Dude, seriously? You complain about people treating you like you are stupid, but then you ask questions like that that have been explained a dozen times on the thread already. You are mixing up two completely separate storylines with your question above. What Conroe not being a flood control reservoir means is that the lake is not designed to have dozens of feet of freeboard space that they can fill with water during a flood event without needing to release water. They have at most about 6 feet over the normal pool height, or maybe even less before they start risking the safety of the dam. So when heavy rains start, and their water level starts rising, they have a few hours up to maybe a day to review the data coming in and decide whether they are going to have to release.
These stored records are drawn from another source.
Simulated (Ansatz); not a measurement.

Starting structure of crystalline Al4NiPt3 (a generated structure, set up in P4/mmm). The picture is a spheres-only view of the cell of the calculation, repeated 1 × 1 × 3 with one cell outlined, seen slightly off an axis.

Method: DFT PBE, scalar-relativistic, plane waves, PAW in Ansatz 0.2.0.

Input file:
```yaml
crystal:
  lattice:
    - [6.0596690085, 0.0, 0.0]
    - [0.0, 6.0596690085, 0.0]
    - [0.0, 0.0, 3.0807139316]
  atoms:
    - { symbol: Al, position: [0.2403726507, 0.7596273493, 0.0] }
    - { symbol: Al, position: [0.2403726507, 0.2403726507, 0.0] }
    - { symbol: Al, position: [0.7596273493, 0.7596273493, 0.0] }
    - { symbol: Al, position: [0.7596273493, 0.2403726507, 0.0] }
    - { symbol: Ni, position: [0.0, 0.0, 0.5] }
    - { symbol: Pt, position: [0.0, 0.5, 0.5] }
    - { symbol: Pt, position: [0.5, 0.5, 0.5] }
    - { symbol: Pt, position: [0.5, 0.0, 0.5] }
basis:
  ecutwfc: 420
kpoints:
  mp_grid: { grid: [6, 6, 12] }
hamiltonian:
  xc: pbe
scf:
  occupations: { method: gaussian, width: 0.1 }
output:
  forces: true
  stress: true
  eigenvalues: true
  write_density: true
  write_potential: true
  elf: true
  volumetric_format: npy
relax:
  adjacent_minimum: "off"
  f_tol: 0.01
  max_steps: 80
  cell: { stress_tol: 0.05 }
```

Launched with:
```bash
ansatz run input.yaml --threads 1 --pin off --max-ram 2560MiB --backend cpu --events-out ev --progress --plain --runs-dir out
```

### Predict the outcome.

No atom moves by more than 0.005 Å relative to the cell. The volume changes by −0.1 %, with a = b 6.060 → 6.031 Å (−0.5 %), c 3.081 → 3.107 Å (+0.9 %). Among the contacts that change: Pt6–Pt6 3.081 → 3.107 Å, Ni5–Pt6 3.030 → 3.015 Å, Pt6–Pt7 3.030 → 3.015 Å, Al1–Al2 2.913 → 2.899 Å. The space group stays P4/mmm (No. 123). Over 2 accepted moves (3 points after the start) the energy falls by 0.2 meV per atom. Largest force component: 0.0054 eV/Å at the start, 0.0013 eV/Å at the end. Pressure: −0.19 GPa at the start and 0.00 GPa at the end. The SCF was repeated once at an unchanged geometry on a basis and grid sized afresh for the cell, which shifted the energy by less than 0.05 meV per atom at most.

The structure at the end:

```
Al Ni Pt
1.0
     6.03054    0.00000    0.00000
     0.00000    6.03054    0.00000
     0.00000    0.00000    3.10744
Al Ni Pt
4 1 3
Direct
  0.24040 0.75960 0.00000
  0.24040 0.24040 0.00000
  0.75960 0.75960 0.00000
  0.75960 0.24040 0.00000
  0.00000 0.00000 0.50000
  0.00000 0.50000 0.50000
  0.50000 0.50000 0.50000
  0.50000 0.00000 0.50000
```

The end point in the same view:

I was on vacation the week prior to Harvey hitting and they were already predicting 20+ inches of rain for the Houston area with a storm anticipated to hang around almost a week. If they need to wait for the lake to get to a certain level before putting plans into action, that is a process that needs to be reevaluated, IMO. So, to the first highlighted point, maybe something can be learned from this for the future, don't you think?
The lake is kept at a certain level because they are a drinking water reservoir and they can't afford to drain the lake every time there might be heavy rain because then there would be no drinking water available when we go into a drought. Also, as has been discussed here many times already, so I guess maybe you just missed it Harvey formed about 4-5 days before it hit, and the predictions for the 35+ inch totals really didn't become more than a distant possibility until about 3 days out. SJRA water takes about 5-7 days to get from Conroe to the gulf, so dumping water for 3 days prior to a predicted deluge would serve only to fill up lake Houston and the San Jac watershed prior to the flood, which would have made things worse. As was said just above this, the process can't be reevaluated...they have to protect the dam...period. That means they have about 6 feet of room to play with and then they have to start releasing at the rate of infill or risk losing the dam. At the rate Conroe was filling, they had about 10 hours before they overtopped the gates. So they had to start releasing ahead of that 10 hours so that they could release at a slower rate. As I explained above, there is simply no time to come up with detailed models of where that flood will reach because every flood is different. And even if the modeling capability was there, the time necessary to complete it isn't.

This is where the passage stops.